By Errol Oh, executive editor of The Star
In some assessments of potential corporate offers or deals, independent advisers are discombobulating investors with seemingly ambivalent advice. It all boils down to the definition of two words.
Soon, the capital market and investors may require the expertise of etymologists, given the recent string of cases of independent advisers (IAs) concluding that proposed corporate exercises are ‘not fair but reasonable’.
Who can blame the minority shareholders of listed companies for feeling confused and powerless when presented with seemingly ambivalent advice? The IA tells them an offer for their shares or a deal is unfair, but in the same breath, it recommends that they accept the offer or vote for the deal because it is deemed reasonable.
It all began in March 2010 when the Securities Commission (SC) issued a consultation paper on offer documentation for take-over and mergers. In it, the SC noted that IAs have evaluated the fairness and reasonableness of offers as a matter of market convention, and that in Malaysia ‘fair and reasonable’ was treated as a composite term. It was also pointed out that there was no definition for the term.
The SC says, ‘The Commission is of the view that since the standard of ‘fair and reasonable’ is used to determine whether an offer should be accepted or rejected, it is important that such a standard be clearly defined and interpreted in a consistent manner.’
Through the paper, the SC proposed to advise IAs on the interpretation of what is ‘fair and reasonable’. Last November, the proposed changes became part of the SC’s Practice Note 15 (PN15) of the Malaysian Code on Take-overs and Mergers 2010. A key difference is that the term ‘fair and reasonable’ is now two distinct criteria.

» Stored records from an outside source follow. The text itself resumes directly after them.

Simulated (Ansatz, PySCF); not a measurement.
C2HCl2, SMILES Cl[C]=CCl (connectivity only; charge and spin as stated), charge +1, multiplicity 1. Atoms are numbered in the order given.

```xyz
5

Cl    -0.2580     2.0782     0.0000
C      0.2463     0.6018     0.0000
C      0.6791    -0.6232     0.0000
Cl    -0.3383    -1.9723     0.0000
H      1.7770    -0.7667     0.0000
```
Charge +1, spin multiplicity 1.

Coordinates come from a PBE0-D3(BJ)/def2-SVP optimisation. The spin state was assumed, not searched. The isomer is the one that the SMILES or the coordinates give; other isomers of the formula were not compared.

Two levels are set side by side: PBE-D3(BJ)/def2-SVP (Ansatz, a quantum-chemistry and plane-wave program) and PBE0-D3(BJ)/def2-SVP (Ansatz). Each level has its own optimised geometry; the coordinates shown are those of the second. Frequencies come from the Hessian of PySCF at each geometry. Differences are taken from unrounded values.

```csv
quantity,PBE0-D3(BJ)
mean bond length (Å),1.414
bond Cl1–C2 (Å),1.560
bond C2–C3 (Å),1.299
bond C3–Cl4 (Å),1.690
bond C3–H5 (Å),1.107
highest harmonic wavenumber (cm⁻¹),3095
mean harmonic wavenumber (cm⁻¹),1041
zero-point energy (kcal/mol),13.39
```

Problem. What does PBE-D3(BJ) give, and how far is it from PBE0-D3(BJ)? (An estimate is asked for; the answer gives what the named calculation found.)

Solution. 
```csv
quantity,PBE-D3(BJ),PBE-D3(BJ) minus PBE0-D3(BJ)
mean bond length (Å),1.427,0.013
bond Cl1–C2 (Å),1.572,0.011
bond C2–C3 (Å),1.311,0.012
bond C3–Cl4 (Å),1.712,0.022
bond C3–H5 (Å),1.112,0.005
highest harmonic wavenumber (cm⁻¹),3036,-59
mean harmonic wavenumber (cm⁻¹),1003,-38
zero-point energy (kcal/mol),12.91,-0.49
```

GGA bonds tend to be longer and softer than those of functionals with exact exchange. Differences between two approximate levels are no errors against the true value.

Assessing fairness of a take-over offer is quantifiable: if the offer price is equal to or higher than market price, but lower than the value of the securities that are the subject of the offer, the offer is considered ‘not fair’. Conversely, a fair offer is when the offer prices are equal to, or higher than, the value of the securities. Reasonableness is a bit more challenging to establish. Say the PN15: ‘In considering whether a takeover offer is ‘reasonable’, the IA should take into consideration matters other than the valuation of the securities that are the subject of the take-over offer.’
The PN15 specifies five factors that IAs should consider when evaluating reasonableness, but it also reminds IAs that they are expected to take into account ‘all relevant factors’. The decoupling of ‘reasonable and fair’ has paved the way for IAs to recommend acceptance of an offer or approval of a proposed transaction even if it is considered not fair but reasonable. This is how it is explained in PN15: ‘Generally, a takeover offer would be considered ‘reasonable’ if it is ‘fair’. Nevertheless, an IA may also recommend for shareholders to accept the take-over offer despite it being ‘not fair’, if the IA is of the view that there are sufficiently strong reasons to accept the offer in the absence of a higher bid than such reasons should be clearly explained’.
Even with explanation it is hard for most investors to digest advice that they should support something that is described as unfair yet reasonable. IAs are meant to safeguard the interest of shareholders by enabling them to make informed decision on certain transactions. However, when investors find it difficult to take independent advice, it is neither a fair nor reasonable solution.
This article first appeared in Accounting and Business magazine, May edition, 2013.